Check Your Homeowner Policygreenspun.com : LUSENET : TimeBomb 2000 (Y2000) : One Thread
This may have been brought up before... if so I apologize. most H.O. Insurance policies exclude coverage for "backing up of sewers and drains". If there are problems with wastewater treatment systems and/or lift stations, this could create a problem which could cause "bugging-out" regardless of how well preped one is. I am considering having a shut-off valve put in if not to expensive. Of course this could be a neighborhood or city-wide failure in which case we would have only protected our property but would probably still have to evacuate if possible. I wonder if the expense of installing a shut-off valve would be covered under the "Sue and Labor" clause of the policy...or,for that matter, any expense to preserve and protect insured real and personal property?
I was a Commercial Inand Marine Underwriter for 17 years before starting my own business several years ago so I'm a little "foggy" on some of the Personal Lines Coverage Parts.I
-- Larry (Stop@thecurb.com), November 24, 1999
con't: do recall that ther has been previous controversy surrounding water damage as a result of freezing pipes. Most companies took the position that the exclusion re. freezing/bursting pipes did not cover the broken pipe but the resulting damage was covered. Sure wouldn't want to be in the Insurance business next year!
-- Larry (Stop@the curb.com), November 24, 1999.
Regarding home owners insurance.....I just had a water heater go out on me. A friend said call your homeowners insurance and they will pay for it. I said, no way!

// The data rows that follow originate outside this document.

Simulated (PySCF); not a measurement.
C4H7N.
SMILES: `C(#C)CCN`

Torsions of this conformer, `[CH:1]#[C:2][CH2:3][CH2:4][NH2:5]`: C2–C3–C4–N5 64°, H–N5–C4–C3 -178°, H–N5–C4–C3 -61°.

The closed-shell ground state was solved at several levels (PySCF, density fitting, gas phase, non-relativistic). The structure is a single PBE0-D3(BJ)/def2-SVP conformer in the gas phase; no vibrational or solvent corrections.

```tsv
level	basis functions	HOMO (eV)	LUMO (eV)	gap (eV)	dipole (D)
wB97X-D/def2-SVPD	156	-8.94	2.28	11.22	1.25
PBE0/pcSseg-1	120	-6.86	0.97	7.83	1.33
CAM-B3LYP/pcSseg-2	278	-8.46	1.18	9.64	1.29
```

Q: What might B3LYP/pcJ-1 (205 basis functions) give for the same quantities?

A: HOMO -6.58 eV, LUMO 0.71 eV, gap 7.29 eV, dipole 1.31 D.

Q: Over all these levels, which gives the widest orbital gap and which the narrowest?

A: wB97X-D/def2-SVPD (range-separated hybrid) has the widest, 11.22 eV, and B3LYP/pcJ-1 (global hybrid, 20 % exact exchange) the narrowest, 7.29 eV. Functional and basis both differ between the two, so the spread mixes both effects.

I called them just to prove my point and they are going to pay for the whole thing except the labor. I could not believe it! Has anybody ever heard of that before? During my lifetime I have replaced several water heaters, but never thought to get my insurance to pay for it. I wonder if they would pay for a new furnace?
-- freddie (email@example.com), November 24, 1999.
I wonder if your rates will go up because you made a claim.
-- Ron Schwarz (firstname.lastname@example.org), November 25, 1999.
Yo Larry! One solution to your concern about backed-up sewers would be to use "dollar plugs". They come in various sizes for use in floor drains and waste pipes. If you have a commode in your basement, you would to remove it to be able to plug up the waste pipe. I was told by a plumber friend that these work. Rots a ruck!
-- Everitt Simpson (email@example.com), November 25, 1999.
Hey, I used one of those plug thingys to stop up a basement drain that had a tendency to spout water during rainstorms. It worked like a charm! It's just two big washers with a rubber doughnut inbetween, and a wingnut and center post that pushes the rubber out when torqued down to seal off the drain. Cheap protection.